Wednesday, 7 August 2013

The primacy of the individual (aka the generalisation trap)

Macro trends

I blogged earlier today about the reported weak retail figures, though you might be forgiven for thinking that we're not in anything even approaching a spending recession if you walked down the always-packed Pitt Street Mall in Sydney. That's partly because I was considering the national picture rather that the state-by-state figures which tend to vary significantly.

Not dissimilarly, if I ever make reference to "wages growth of 3.2% in Australia", as sure as night follows day someone will comment that they have been made redundant or forced to take a pay cut, and therefore my quoted numbers are flawed. Again, that's because I'm considering the macro picture rather than the circumstances of each individual. 

I could instead say, "it's more likely that you got a 5% pay rise if you work in mining than if you work in manufacturing" but that would still be a generalisation. Economics tends to take this 'top down' approach of looking at figures in aggregate as the best-available mechanism for policies to be set, but it does have obvious flaws.

The Austrian School

The Austrian School of economics in the late 19th century instead preferred to concentrate on individuals and their own motivations for taking decisions, such as whether to go and spend money at the Pitt Street Westfield (or whatever the 19th century equivalent was - taking a tram to QVB shopping boutiques to buy a pocket watch?) or to save for a rainy day. After all, the aggregate figures that are quoted by economists are ultimately the result of many thousands of decisions taken by individuals. 

As the 20th century moved on, this idea of what Karl Marx called with disdain "the cult of the individual" gradually became the all-important philosophy in policy-making, culminating in 'Reaganomics' in the US and Maggie Thatcher's free market "loadsamoney" policies in the United Kingdom. Free market reform and laissez faire policies reigned.

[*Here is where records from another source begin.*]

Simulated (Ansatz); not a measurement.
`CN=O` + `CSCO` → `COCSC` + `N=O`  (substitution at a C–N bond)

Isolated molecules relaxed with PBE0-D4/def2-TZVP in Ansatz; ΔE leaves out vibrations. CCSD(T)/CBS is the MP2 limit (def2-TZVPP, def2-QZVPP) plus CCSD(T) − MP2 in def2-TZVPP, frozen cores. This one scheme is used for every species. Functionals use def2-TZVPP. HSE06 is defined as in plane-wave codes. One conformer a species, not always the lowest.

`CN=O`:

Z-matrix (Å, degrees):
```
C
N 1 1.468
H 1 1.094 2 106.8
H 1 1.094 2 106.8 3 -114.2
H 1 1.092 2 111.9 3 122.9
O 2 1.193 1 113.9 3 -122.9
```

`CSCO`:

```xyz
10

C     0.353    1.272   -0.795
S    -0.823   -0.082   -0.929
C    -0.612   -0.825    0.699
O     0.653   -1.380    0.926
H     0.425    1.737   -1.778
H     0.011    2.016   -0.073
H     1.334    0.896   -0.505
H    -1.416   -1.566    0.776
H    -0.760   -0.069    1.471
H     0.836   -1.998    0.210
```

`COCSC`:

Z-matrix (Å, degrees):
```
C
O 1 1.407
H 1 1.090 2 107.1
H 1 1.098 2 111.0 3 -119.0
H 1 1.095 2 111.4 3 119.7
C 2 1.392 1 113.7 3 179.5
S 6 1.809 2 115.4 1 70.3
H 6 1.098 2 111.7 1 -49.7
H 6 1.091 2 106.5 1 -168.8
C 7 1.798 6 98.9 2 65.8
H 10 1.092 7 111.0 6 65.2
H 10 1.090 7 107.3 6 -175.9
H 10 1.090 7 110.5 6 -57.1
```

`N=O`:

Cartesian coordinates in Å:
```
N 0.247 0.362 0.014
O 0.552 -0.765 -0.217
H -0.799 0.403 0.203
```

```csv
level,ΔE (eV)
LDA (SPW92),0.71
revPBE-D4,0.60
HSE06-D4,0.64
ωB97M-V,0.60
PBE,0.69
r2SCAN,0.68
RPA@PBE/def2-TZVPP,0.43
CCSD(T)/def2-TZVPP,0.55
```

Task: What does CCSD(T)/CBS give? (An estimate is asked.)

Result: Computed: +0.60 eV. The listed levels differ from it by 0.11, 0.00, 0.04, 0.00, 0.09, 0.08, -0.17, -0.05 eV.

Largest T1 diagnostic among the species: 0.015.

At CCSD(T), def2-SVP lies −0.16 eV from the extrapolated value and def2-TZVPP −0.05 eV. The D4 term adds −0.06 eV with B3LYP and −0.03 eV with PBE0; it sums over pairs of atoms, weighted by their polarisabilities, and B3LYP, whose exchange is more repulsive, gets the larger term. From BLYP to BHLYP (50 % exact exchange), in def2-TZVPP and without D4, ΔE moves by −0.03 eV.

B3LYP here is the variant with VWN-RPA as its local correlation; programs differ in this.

The Austrian School of economics has come to be recognised as very important, in particular because its proponents correctly predicted the downfall of communism, suggesting that state-controlled policies would eventually fail because they failed to recognise the primacy of the individual.

Confidence in economics

The failings of mainstream economics are fairly well understood these days. I mean, check out the confidence that the Reserve Bank of Australia has in its own forecasts of, say, GDP growth. The RBA is only 90% confident of forecasting GDP of between ~0.5% and ~5.5% - a seemingly preposterous difference of 500bps!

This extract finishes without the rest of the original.